WASHINGTON - America’s small and independent oil and gas producers are leading our nation to a new age of energy abundance and security. Oil imports have decreased from 60 percent in 2005 to 47 percent today, thousands of Americans are back to work, and OPEC nations like Saudia Arabia have admitted to feeling uneasy about North America’s vast new energy supplies. Yet it is only with strong leadership and increased access to our immense onshore and offshore energy reserves that our nation will be able to truly follow the path that the independents have paved. With the 2012 election nearing by the day, we are reminded of this fact now more than ever.

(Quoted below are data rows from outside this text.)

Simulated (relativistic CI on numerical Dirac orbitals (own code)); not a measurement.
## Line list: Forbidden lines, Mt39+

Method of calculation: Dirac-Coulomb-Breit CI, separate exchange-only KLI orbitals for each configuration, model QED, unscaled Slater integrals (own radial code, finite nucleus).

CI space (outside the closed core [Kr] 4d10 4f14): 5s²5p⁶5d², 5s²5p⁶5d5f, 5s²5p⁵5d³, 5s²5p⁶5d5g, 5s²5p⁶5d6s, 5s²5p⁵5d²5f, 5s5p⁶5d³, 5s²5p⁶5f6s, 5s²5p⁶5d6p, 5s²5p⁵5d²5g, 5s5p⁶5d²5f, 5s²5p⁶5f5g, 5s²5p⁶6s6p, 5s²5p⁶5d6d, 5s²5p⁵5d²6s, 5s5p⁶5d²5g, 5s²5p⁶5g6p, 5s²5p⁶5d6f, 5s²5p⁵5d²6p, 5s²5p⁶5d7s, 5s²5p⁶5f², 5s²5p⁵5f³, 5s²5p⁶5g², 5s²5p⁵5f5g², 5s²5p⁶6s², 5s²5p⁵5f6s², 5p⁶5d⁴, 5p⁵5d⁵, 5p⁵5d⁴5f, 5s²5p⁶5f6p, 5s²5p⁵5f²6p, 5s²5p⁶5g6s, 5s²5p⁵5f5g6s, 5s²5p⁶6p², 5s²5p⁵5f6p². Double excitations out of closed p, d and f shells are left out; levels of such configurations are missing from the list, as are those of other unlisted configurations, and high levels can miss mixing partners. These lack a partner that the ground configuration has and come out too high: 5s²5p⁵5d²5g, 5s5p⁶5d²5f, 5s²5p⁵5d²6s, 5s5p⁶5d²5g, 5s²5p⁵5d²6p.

As the Independent Petroleum Association of America’s (IPAA) President Barry Russell noted this week in the National Journal, “it is important that the United States looks inside its borders to flex its own energy muscles.” Few could say it better:
“The United States stands at a critical juncture. One road, chained in limited access and overregulation, leads to deepening dependence on foreign pressures and economic stagnation. The other road, propelled by opened access and thoughtful regulation, beckons to economic rebirth and an energy future we can call our own. Let’s hope that the U.S. government guides us in the second direction. (National Journal, 1/4/12)
As the much anticipated Iowa Caucus came to a close-and the 2012 election comes knocking on our doorstep-we are again reminded of our nation’s need for strong, decisive, and engaged leadership. Without it, our nation’s health and success are placed at risk, our vast energy reserves remain in limbo, and jobs and security for our citizens are cast off as mere causalities of inaction.
To date, the immense success of our nation’s independent producers, regardless of the federal government’s barriers to development, has been truly impressive. From North Dakota to Pennsylvania to Colorado-American energy is spurring growth across the nation. We must ensure its continued success.
The facts are not hard to find (but we found them for you):
- America’s Future Is Oil. Even if you don’t count Alaska, the new boom of off-shore drilling and oil shale production should add another 1.5 million barrels a day to our domestic output by 2015. That’s closing on Saudi Arabia’s daily total. (Fox,1/4/12)
- Deep Gulf drilling thrives 18 mos. after BP spill. Two hundred miles off the coast of Texas, ribbons of pipe are reaching for oil and natural gas deeper below the ocean’s surface than ever before. (Associated Press, 1/1/12)
- Obama’s Fracking Rules Show Policy on ‘Wrong Track,’ API Says. President Barack Obama’s energy policy is on the “wrong track” by promoting natural gas while drafting restrictions on the hydraulic fracturing process that produces the fuel, the biggest energy industry group said. (Bloomberg, 1/4/12)
- More Brown Jobs. Try as government usually does, it’s hard to keep the U.S. economy down. That’s the message of yesterday’s announcement of some $4.8 billion in new foreign investment in America’s booming shale oil and gas industry. (Wall Street Journal, Editorial, 1/3/12)
- Oil and Gas Bubble Up All Over. You’ll know the U.S. energy industry is really on the rebound when North Dakota’s newfangled Bakken oil field starts pumping more crude than Alaska’s stalwart Prudhoe Bay. Energy experts expect it to happen in 2012. (Wall Street Journal, 1/3/12)
- Colorado emerges as next oil frontier. In Colorado, the target is the tight oil of the Niobrara formation. Houston-based Ultra Petroleum Corp. is on the fringe of the formation in El Paso County and believes it can unearth 150 million barrels of oil. (Globe and Mail, 1/4/12)
- Group says ND is oil development leader. The president and CEO of the American Petroleum Institute has identified North Dakota as one of the oil development leaders in this country. Jack Gerard delivered the institute’s second annual State of American Energy address Wednesday in Washington, D.C. (Minot Daily News, 1/5/12)
- Pennsylvania boomtown is fracking its way to one of nation’s highest growth rates. Williamsport, best known as the home of Little League Baseball, is now the seventh-fastest-growing metropolitan area in the country, according to Bureau of Economic Analysis data released this year. Thanks to fracking, it is suddenly flush, brought back to life by a natural gas boom as energy companies and roughnecks hunt for profits under the nearby Appalachian hills. (The Daily,1/2/12)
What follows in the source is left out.